A word to Dartmouth alumni

As you can’t help knowing by now, the powers-that-be at Dartmouth College are engaged in a public relations blitz and major league turn-out-the-vote effort supporting passage of the proposed alumni constitution. We urge alumni to vote “Reject” on the proposed constitution and “Accept” on proposed amendments two through five. (Voting continues through October 31.) Today the American Council of Trustees and Alumni issued a press release (with many links) on the college’s electioneering:

Despite growing alumni concern about fairness and due process, Dartmouth College administrators have refused to respond to inquiries from the American Council of Trustees and Alumni concerning questionable election procedures.

Graduates of Dartmouth College are currently voting on whether to accept a proposed new alumni governance constitution. The document—which a broad coalition of students and alumni opposes as undemocratic—would dramatically restrict Dartmouth’s unique petition process for alumni trustees.

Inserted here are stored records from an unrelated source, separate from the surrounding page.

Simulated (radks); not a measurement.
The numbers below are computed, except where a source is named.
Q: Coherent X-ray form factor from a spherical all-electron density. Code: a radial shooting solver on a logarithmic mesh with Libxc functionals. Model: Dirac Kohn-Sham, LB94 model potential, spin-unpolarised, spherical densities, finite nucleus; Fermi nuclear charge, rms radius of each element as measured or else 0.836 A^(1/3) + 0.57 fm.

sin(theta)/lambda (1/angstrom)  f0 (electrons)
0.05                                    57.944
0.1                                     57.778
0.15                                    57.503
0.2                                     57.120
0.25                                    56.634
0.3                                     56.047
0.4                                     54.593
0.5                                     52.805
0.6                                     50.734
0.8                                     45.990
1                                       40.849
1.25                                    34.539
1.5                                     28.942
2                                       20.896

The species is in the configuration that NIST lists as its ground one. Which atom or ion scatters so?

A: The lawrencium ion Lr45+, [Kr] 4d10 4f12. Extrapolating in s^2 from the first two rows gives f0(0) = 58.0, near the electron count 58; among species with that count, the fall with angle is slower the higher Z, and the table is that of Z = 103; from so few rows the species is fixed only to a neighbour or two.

According to Dartmouth’s student newspaper, college spokesman Roland Adams pledged that the administration would remain “uninvolved” in the debate. “This is a discussion mainly among Dartmouth alumni, and that’s as it should be,” Adams said.

But, before the voting even began, 2006 graduate Nick Stork told the student newspaper that during his senior year he was called into a meeting with two administrators and berated about an e-mail he had written opposing the new constitution. Student employee Andrew Eastman also said that his supervisor—a Dartmouth administrator—called him in for a meeting in which he was verbally “attacked for what [he] had written” about the proposed constitution on a website. And two mass e-mails encouraging a “yes” vote were sent to alumni using Dartmouth e-mail servers.

In an August 23 letter to Dartmouth president James Wright, ACTA noted these irregularities, asking him to take immediate steps to make certain his administration was keeping its pledge of neutrality to alumni. Over a month later, Wright still has not responded. Instead, he and others have stepped up the administration’s electioneering in favor of the proposed new constitution.

On Sept. 9, Wright himself violated the neutrality pledge when he voted—in his capacity as a Dartmouth trustee—to recommend that alumni vote “yes” on the proposed constitution. Wright also endorsed the constitution in a speech, going on to accuse concerned alumni of uttering “many misleading statements” and “attacks on Dartmouth’s alumni volunteers.”

The day after the trustees voted, Dartmouth sent another mass e-mail to alumni, this one with an exhortation from the chairman of Dartmouth’s board to vote “yes.” Dartmouth administrator Patricia Fisher also sent a mass e-mail from her College account on Sept. 11 with an alumna’s call to “advocate for the proposed constitution.”

Concerned alumni say the online ballot—which will be available through Oct. 31—is also biased. For each provision on the ballot, the Executive Committee of the Dartmouth Association of Alumni has inserted a large multi-colored statement endorsing or rejecting the proposed change. No such statements are available to other viewpoints.

“Can’t Ivy League graduates make up their own minds?” ACTA’s Neal asked. “It truly is a sad day when a college thinks it must force feed its own alumni on how to vote on matters affecting the future of their alma mater.”

ACTA has been supporting concerned alumni at Dartmouth for over a decade. ACTA National Council member William K. Tell, Jr. spearheaded the creation of Dartmouth Alumni for Open Governance in the 1990s. In 2004 and 2005, ACTA lauded the election of alumni petition candidates—T.J. Rodgers, Todd Zywicki, and Peter Robinson—to the Dartmouth Board of Trustees on platforms of free speech, an undergraduate focus, and support of athletics. All three now oppose the proposed new constitution because it would impose burdensome new requirements on future petition candidates.

The campaign to enact the proposed constitution began in May, when the leaders of the Dartmouth Association of Alumni announced that they were “postponing” the scheduled elections for their own offices. ACTA protested this move in a June 1 letter, which resulted in media coverage in the New York Times, New Hampshire Union Leader, Boston Globe, and many other outlets.

The Wall Street Journal has since editorialized against the constitution, joined by Dartmouth’s liberal and conservative student newspapers and the leaders of the New Hampshire Young Democrats and Dartmouth College Republicans.

“At a time of many challenges in higher education, alumni and students can offer informed and thoughtful input,” Neal concluded. “We hope President Wright will reverse course and keep his promise to let the alumni debate this issue themselves. The administration’s electioneering is neither necessary nor appropriate.”